The first astronauts to ride a SpaceX capsule into orbit splashed down back to earth on Sunday in the Gulf of Mexico.
NASA pilots Doug Hurley and Bob Behnken stayed on the space station for two months.
The mission made history as it was the first time a private company, Elon Musk's SpaceX, successfully sent humans into orbit.
It's also the first splashdown in 45 years for NASA astronauts.
Hurley was heard saying "it's truly our honour and privilege," before radio communications become choppy and cut out.
“Welcome back to planet Earth and thanks for flying SpaceX,” said Mission Control from SpaceX headquarters.
“It’s a little bit overwhelming to see everybody here considering the things that have gone on the last few months since we’ve been off planet," Hurley said after arriving back home in Houston Sunday evening where they were greeted by a small masked-gathering of family and officials, including Musk.
Musk had rushed to Houston from SpaceX headquarters in Hawthorne, California, to welcome them. He was clearly moved — and relieved — while addressing the group.
“I’m not very religious, but I prayed for this one,” he said.
The test pilots departed the International Space Station on Saturday night, and awoke to a recording of their young children urging them to “rise and shine” and “we can’t wait to see you.”
“Don’t worry, you can sleep in tomorrow,” said Behnken’s 6-year-old son Theo, who was promised a puppy after the flight. “Hurry home so we can go get my dog.”
US President Donald Trump hailed its safe return on Twitter, saying: "Great to have NASA Astronauts return to Earth after very successful two month mission."
The United States has had to rely on Russia for rides to space since the last Space Shuttle flew in 2011.
Tropical Storm Isaias, which had scuppered Endeavour's original landing site in the Atlantic, was nearing Florida's east coast Sunday, hundreds of miles away.
Plans called for the Dragon capsule, named Endeavour by its crew, to go from a screaming orbital speed of 17,500 mph (28,000 kph) to 350 mph (560 kph) during reentry in the atmosphere and finally to 15 mph (24 kph) at splashdown.
The last time NASA astronauts returned from space to water was on July 24, 1975, in the Pacific, the scene of most splashdowns, to end a joint U.S.-Soviet mission known as Apollo-Soyuz.
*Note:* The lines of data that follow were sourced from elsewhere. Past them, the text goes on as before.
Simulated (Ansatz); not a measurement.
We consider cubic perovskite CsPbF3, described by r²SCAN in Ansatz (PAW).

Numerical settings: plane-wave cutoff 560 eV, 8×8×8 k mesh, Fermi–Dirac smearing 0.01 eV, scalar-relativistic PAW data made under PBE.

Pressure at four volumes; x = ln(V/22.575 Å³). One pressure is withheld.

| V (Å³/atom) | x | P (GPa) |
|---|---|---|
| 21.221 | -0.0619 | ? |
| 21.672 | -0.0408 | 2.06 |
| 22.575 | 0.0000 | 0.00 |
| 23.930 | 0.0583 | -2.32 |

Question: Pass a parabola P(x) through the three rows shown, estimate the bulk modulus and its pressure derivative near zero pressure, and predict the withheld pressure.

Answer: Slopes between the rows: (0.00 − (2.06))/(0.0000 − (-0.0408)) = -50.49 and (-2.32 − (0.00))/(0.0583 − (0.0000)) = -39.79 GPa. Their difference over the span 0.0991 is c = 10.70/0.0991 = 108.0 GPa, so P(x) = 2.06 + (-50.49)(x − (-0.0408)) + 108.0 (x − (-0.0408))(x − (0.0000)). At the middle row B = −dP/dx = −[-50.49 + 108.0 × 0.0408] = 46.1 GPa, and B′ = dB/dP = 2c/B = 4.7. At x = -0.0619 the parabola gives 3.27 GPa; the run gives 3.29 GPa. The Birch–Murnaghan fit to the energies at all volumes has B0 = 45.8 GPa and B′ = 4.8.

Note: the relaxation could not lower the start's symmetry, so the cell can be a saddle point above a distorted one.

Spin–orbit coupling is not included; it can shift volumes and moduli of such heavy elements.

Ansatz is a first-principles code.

NASA hired SpaceX and Boeing in 2014 to taxi astronauts to and from the space station, under contracts totalling $7 billion.
Both companies launched their crew capsules last year with test dummies.
SpaceX’s Dragon aced all of its objectives, while Boeing’s Starliner capsule ended up in the wrong orbit and was almost destroyed because of software errors.
As a result, the first Starliner flight carrying astronauts isn’t expected until next year.